During the 1880s and 1890s the central business district (CBD) of Los Angeles was located around Spring and Main streets from just south of the Los Angeles Plaza to Second Street. Of the old CBD not a single building remains except at the extreme southern edge below 2nd Street, as all structures from this period were razed to make way for the construction of the Civic Center during the 1930s–1950s.[1][2]

History[edit]

Prior to the completion of the transcontinental railroad, Los Angeles was a small town (population 1860: 4,385; 1870: 5,728) of low-lying adobe and brick buildings. Most businesses were located on or nearby the Plaza. With the arrival of the railroad the city grew in population, almost quintupling in ten years (1880: 11,183, 1890: 50,395) and businesses opened further south and west away from the Plaza; especially along Spring and Main, reaching southward to Temple, First, and Second streets.[1][2]

After the turn of the 20th century, banks, hotels, and retailers would establish much larger buildings along Spring and Broadway from Third Street southward, in the area today called the Historic Core; the central business district would shift to the area between Third and Ninth streets: along Broadway for retail, cinemas, and restaurants; and along Spring Street for banks and financial businesses, the Spring Street Financial District.[1][2]
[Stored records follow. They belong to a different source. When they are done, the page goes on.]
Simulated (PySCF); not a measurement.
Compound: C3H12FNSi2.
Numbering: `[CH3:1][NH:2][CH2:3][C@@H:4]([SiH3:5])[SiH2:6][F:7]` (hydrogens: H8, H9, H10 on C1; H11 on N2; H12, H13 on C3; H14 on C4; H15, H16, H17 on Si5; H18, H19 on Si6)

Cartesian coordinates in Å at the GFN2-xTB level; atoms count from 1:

The blocks north of Second Street lost prestige and began to house businesses catering to working-class and Spanish-speaking Angelenos; the buildings deteriorated.[1][2]

Streets[edit]

The area contained many streets which no longer exist or only exist outside the boundaries of the 1880s-1890s CBD; these include: Arcadia St., Buena Vista St., Center Pl., Commercial St., Ferguson St., Franklin St., Marchessault St. (now Paseo de la Plaza), Market Ct., New High St., Nigger Alley, and Requena St.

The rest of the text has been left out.